Strategy: Retrieve similar citations from database, use ML to rank/select.
Advantages:
- Leverages existing resolved citations
- Good for rare author/work combinations
- Can explain predictions via retrieved examples
Architecture:
Input: "Thuc. 3.38"
↓
Embedding model → Dense vector representation
↓
Vector DB → Retrieve top-K similar resolved citations
↓
Ranking model → Score candidates
↓
Output: Highest-scoring URN
Recommended Approach: Hierarchical Classification (NOT seq2seq)
This implementation uses:
- Rule-based baseline (perseus-citation-processor) for 87.6% of citations
- Hierarchical DNN classifiers for the remaining 12.4%
- Author classifier (DeBERTa)
- Work classifier (DeBERTa, conditioned on author)
- Confidence scorer (DeBERTa) to validate rule-based outputs
Why hierarchical classification over seq2seq?
- Guaranteed valid URNs (no hallucination)
- Interpretable decisions (author vs work failures)
- Efficient (small vocabularies)
- Better uncertainty handling (top-k at each stage)
This project uses the perseus-citation-processor as the rule-based foundation:
Performance on 246K citations:
- ✅ 87.6% resolution rate (216K resolved)
- ❌ 12.4% unresolved (30K citations)
- ⚡ Fast: 28 seconds for 125 XML files
- 📚 Comprehensive author/work mappings (Greek, Latin, Scholia)
The DNN components handle the remaining 12.4% plus add confidence scoring.
Input Citation
↓
[perseus-citation-processor] ← Rule-based (87.6% coverage)
↓
┌───┴────┐
↓ ↓
Resolved Unresolved
↓ ↓
[Confidence [DNN Resolution
Scorer] Model]
↓ ↓
High conf? URN + conf
↓ ↓
Yes→Output Merge→Output
No↘ ↗
[DNN Model]
Purpose: Resolve the 30K citations that rule-based system couldn't handle.
Approach: Hierarchical Classification (NOT seq2seq generation)
Why Classification over Seq2Seq:
- URNs are structured catalog lookups, not creative text
- Guaranteed valid outputs - cannot hallucinate invalid author/work combinations
- Interpretable - see exactly which stage succeeded/failed
- Efficient - small vocabulary (~500 authors × ~50 works = 25K combinations)

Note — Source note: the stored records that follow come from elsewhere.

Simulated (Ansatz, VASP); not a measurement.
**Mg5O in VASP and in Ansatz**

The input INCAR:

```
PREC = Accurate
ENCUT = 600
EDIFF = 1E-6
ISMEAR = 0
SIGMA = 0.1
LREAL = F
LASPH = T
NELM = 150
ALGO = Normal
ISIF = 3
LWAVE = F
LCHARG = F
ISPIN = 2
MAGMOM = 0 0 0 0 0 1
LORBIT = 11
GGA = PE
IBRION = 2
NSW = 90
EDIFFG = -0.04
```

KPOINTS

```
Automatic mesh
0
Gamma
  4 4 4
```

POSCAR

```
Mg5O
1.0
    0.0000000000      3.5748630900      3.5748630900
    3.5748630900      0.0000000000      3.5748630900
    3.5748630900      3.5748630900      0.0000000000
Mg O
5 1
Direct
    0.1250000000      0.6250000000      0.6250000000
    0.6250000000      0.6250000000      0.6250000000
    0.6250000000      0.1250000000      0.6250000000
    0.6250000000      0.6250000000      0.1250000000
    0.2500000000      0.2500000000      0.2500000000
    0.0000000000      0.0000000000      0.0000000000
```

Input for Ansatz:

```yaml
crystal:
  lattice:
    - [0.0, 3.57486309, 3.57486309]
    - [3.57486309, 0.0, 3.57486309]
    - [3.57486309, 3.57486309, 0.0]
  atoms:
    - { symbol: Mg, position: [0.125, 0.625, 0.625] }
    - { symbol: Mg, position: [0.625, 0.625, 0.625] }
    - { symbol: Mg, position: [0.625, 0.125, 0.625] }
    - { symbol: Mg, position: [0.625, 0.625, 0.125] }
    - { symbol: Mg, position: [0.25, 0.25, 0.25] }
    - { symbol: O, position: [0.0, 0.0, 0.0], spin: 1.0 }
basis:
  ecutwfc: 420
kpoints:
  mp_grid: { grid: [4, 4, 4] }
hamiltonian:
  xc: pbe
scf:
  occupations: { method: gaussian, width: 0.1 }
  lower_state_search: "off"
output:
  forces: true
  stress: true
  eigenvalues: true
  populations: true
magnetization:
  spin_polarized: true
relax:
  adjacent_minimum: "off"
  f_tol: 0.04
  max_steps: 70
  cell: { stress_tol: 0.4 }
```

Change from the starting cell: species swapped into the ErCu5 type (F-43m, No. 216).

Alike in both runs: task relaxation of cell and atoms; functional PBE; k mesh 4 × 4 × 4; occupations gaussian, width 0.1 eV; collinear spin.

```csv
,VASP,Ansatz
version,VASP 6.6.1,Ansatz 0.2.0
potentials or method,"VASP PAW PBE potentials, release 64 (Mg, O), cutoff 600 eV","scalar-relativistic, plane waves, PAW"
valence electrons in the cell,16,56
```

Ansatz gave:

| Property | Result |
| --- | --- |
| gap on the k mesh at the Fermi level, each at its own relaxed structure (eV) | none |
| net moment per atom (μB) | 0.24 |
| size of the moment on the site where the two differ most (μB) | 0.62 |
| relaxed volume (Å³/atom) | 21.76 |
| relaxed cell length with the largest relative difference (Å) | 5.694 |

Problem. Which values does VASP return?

- Better uncertainty handling - top-k predictions at each stage
Architecture: Multi-stage classification pipeline
"Hdt. 8.82"
↓
[Author Classifier] → tlg0016 (Herodotus) [confidence: 0.95]
↓
[Work Classifier] → tlg0016.tlg001 (Histories) [confidence: 0.92]
↓
[Edition Selector] → perseus-grc2 (rule-based: Greek text → grc)
↓
[Passage Parser] → 8.82 (rule-based extraction)
↓
Assemble: "urn:cts:greekLit:tlg0016.tlg001.perseus-grc2:8.82"
Implementation:
from transformers import AutoModelForSequenceClassification, AutoTokenizer
import torch
class AuthorClassifier:
"""Stage 1: Classify citation to author URN"""
def __init__(self):
# Load perseus-citation-processor author catalog
self.author_catalog = self.load_author_catalog() # ~500 Greek/Latin authors
self.author_to_id = {urn: i for i, urn in enumerate(self.author_catalog)}
self.id_to_author = {i: urn for urn, i in self.author_to_id.items()}
# DeBERTa classifier over author vocabulary
self.model = AutoModelForSequenceClassification.from_pretrained(
"microsoft/deberta-v3-base",
num_labels=len(self.author_catalog)
)
self.tokenizer = AutoTokenizer.from_pretrained("microsoft/deberta-v3-base")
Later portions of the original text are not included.